An important measurement for a soccer player’s development is how much skill s/he learns that “carries on” to the next team they will join. In other words, as players grow, mature and change teams and levels, the main question remains:
How much of what they’ve learned in the past is useful to them in the future?
The best way to improve a player’s skills or technique ability is through constant repetition and high intensity of contact with the ball. Games provide very limited technical benefits since players don’t get many touches on the ball. When you have 22 players sharing one ball, each player only gets on average 20-40 ball touches per game. In fact, depending on position and amount of minutes played, some players only touch the ball 10-20 times per game. This should not be our coaching philosophy of developing players.

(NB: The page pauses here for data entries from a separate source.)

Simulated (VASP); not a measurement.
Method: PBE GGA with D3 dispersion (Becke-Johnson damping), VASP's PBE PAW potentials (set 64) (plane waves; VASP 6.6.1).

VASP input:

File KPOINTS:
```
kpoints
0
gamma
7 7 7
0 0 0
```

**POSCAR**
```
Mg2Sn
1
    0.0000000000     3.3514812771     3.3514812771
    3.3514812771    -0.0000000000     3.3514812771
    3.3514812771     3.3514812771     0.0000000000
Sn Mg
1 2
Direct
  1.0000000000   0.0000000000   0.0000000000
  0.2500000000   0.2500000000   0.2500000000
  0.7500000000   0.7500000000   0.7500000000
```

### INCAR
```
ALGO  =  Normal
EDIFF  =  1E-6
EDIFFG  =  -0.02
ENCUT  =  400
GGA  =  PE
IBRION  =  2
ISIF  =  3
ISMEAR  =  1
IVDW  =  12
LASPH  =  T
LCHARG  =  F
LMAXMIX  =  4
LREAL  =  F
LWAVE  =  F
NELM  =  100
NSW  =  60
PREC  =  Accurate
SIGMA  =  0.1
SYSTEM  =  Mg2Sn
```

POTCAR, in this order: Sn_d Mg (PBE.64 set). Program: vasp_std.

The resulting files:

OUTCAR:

In a well structured practice that is geared towards technical development, players would typically touch the ball hundreds of times in one single practice. By keeping the player-to-ball ratio small (1:1 through 4:1) and using small-sided games, each player would easily accomplish 200-400 touches, and often even more, in a 90 minute practice session. The coach’s role is to provide players an environment where they can get challenged, learn, and excel so they can achieve their potential. It is obvious that practices provide much better technical development than games.
In terms of tactics, in a well constructed practice, under the guidance of a knowledgeable coach, the potential for learning how to solve soccer tactical problems is enhanced by more repetition and more scope for the coach to provide feedback. The use of small-sided activities further increases the learning opportunities. Great coaches understand the tactical side of the game but most importantly know how to explain and pass that knowledge to the players.
A quality practice will be more effective at teaching the tactical principles than a game. Games improve team cohesion and teach players functional roles. But since cohesion and functional roles are to a large extent team-specific, the long term benefits from games are limited. Also, when players are tactically intelligent, cohesion and roles are easy to teach and it doesn’t take many games to accomplish.
Again, it should be clear that practices have a much bigger impact on the technical and tactical development of players than games. Players experience many more touches on the ball and more learning moments in practices compared to games. In fact, the number of ball touches in games for each player is practically negligible. Hence, practices should outnumber games by a large ratio.
In conclusion we believe practices are more conducive to long term technical and tactical development since they provide the skill foundation that is transferable from team to team and from level to level. Where games tend to develop ‘perishable’ benefits, such as team cohesion and match fitness. Games are the ultimate test for players to try out executing their skills and ideas at game speed situations. When players succeed in those situations they become more comfortable and their confidence increases. Training and games go hand in hand because one without the other would not complete our athletes from a technical, tactical, physical or psychosocial aspect. We truly hope that players and parents have a much better understanding on the importance of training and the impact it has on developing quality athletes without ignoring the games.